Ah I see, a Mac user. Yeah, a friend of mine in LA was talking about how he uses Compressor, and how FCP detects all this natively. That’s probably why there was some confusion.
Unfortunately, I’ve found no evidence that Premiere Pro does the reverse telecine. That’s why I’ve been looking into AE. Seems to be the only Adobe tool that does an efficient job of this.
“Do I have to maintain the absolute best quality I can, and suffer with clips that may not play smoothly? Id go with the Animation codec at best quality: it’s compressed, but LOSSLESS.”
I’d rather not lose any quality, so I might have to try this.
Do I have to do very little extra to the clips? I might use the Photo JPEG codec at 95%.
This is also an option, as I don’t really have much else to do besides cross fading, cutting. I’d love to use the plugin Magic Bullet Looks, but that eats up a LOT of processor, and I’m just not sure it’s really worth it; not yet
My admonition about big file sizes still holds: “high quality” and “small file size” are mutually-exclusive terms. Get used to big files.
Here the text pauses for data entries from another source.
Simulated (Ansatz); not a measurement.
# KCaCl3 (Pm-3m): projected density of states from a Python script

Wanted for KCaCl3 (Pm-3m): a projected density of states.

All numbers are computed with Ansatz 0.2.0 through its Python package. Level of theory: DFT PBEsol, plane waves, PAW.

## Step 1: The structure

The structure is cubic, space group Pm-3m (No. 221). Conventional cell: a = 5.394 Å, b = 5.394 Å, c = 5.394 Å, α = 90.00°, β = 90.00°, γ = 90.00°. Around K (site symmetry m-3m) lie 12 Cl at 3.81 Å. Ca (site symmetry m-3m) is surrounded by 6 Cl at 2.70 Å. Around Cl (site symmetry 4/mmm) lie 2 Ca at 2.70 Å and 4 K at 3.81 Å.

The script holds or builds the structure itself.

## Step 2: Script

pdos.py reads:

Yeah, I’m prepared. I think the problem is that I just didn’t think that my computer would have such an issue with these larger files. Something like 2 gig lags out, whereas I used to be working in the DV realm, and I’d be working with a 4 gig file, no problem. My friend suggested that my bitrate was way too high, and that might be the case as well. He suggested I aim for 150mb/s, but of course, AVI rendering doesn’t have a bitrate adjuster, as it’s uncompressed.
I’ll give the other two settings a try and see what happens.